You are viewing a plain text version of this content. The canonical link for it is here.
Posted to user@commons.apache.org by William J Rust <wj...@weru.ksu.edu> on 2007/09/17 23:36:49 UTC

normal deviates don't pass t test

I'm working on a climate simulation program that takes monthly averages 
and generates daily readings that are assumed to be normally 
distributed. The following program creates 10 sets of 100,000 random 
deviates with mean 10 and SD 5. It then applies a t test (results below) 
to ensure that the generated numbers are good enough. As the results 
show, they aren't. I'm wondering a) I am doing something wrong or b) is 
there something wrong with the stats routines?

Thanks,

wjr

package usda.weru.cligen2;

import org.apache.commons.math.MathException;

/**
 *
 * @author wjr
 */
public class TestNormal {
        
    static org.apache.commons.math.distribution.NormalDistributionImpl nd =
            new 
org.apache.commons.math.distribution.NormalDistributionImpl(10, 5);

    public static void main(String[] args) {
        double[] arry = new double[100000];
        java.util.Random ran = new java.util.Random(1l);
        
        for (int jdx = 0; jdx < 10; jdx++) {
            for (int idx = 0; idx < arry.length; idx++) {
                try {
                    arry[idx] = 
nd.inverseCumulativeProbability(ran.nextDouble());
                } catch (MathException ex) {
                    ex.printStackTrace();
                }
            }
            try {
                System.out.println("ttest " + 
org.apache.commons.math.stat.inference.TestUtils.tTest(10,arry));
            } catch (IllegalArgumentException ex) {
                ex.printStackTrace();
            } catch (MathException ex) {
                ex.printStackTrace();
            }
        }
    }
}

Output:

>
> run-single:
> ttest 0.3433300114960922
> ttest 0.1431930575825282
> ttest 0.12336027805916228
> ttest 0.49478850669361796
> ttest 0.9216887341410063
> ttest 0.9937228334312525
> ttest 0.13669784550400177
> ttest 0.9646134537758599
> ttest 0.9965741269090211
> ttest 0.03815948891784959
> BUILD SUCCESSFUL (total time: 20 seconds)

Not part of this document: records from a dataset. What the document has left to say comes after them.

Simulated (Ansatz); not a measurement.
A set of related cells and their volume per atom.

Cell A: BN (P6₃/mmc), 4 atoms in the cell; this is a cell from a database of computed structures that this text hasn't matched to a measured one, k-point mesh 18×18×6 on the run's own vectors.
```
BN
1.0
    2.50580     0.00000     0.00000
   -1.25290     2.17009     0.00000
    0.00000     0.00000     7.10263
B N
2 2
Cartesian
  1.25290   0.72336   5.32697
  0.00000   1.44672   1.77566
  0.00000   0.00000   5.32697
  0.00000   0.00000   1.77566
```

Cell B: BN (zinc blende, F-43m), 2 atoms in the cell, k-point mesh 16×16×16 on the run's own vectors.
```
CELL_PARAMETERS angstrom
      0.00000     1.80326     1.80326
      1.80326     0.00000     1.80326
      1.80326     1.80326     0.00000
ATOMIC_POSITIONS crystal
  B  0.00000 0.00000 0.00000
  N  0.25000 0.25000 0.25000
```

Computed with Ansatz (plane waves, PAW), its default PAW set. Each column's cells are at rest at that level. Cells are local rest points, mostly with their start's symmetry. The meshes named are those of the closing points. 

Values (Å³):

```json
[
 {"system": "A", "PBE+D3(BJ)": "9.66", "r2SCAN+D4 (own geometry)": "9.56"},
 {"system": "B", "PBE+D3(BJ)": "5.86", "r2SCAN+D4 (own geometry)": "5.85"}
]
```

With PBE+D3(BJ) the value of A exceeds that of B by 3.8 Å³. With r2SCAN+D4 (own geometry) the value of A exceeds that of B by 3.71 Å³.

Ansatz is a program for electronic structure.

---------------------------------------------------------------------
To unsubscribe, e-mail: user-unsubscribe@commons.apache.org
For additional commands, e-mail: user-help@commons.apache.org


Re: normal deviates don't pass t test

Posted by Phil Steitz <ph...@gmail.com>.
On 9/24/07, Bill Rust <wj...@weru.ksu.edu> wrote:
> Thanks for the reply.
>
> First, the reason for using NormalDistributionImpl is that I'm
> translating from FORTRAN and I wasn't thinking a whole lot. Using Random
> makes sense.
>
> Second, I'm not really caring, at least not yet, about how normal my
> output samples are. What I do really care about is that the means of my
> generated samples match the observed means. For example, if I start with
> an observed max temperature of 30, I want to determine that 30 is within
> the confidence interval of the sample at a 90% level. What I think that
> I am getting is, using the same technique, half the time I am hitting my
> goal and the other half my samples stink. If my understanding is
> correct, I should be getting a 90% confidence level 9 times out of 10,
> more or less, which clearly isn't happening.
>

You can't conclude that from the t-test, which as I said does not
support rejecting the null hypothesis that the means are equal at the
90% level except in the last case presented (one in the ten you have
presented).  So the results appear to show that the sample means are
distributed as they should be.

Sorry if I was not clear in my explanation of what the t-test p-value
represents.  I think you may be reversing the probabilities in your
interpretation.  The p-value (what t-test reports) represents the
probablility that, assuming the the sample is drawn from a population
with mean equal to the target, a difference as least as large as that
observed between the sample mean and the true mean will be obtained in
a random sample of the given size.  If that probablity is less than
.1, you can reject the null hypothesis that the means are the same
with 90% confidence.  Only one out of ten of your samples supports
this (exactly as would be expected by chance).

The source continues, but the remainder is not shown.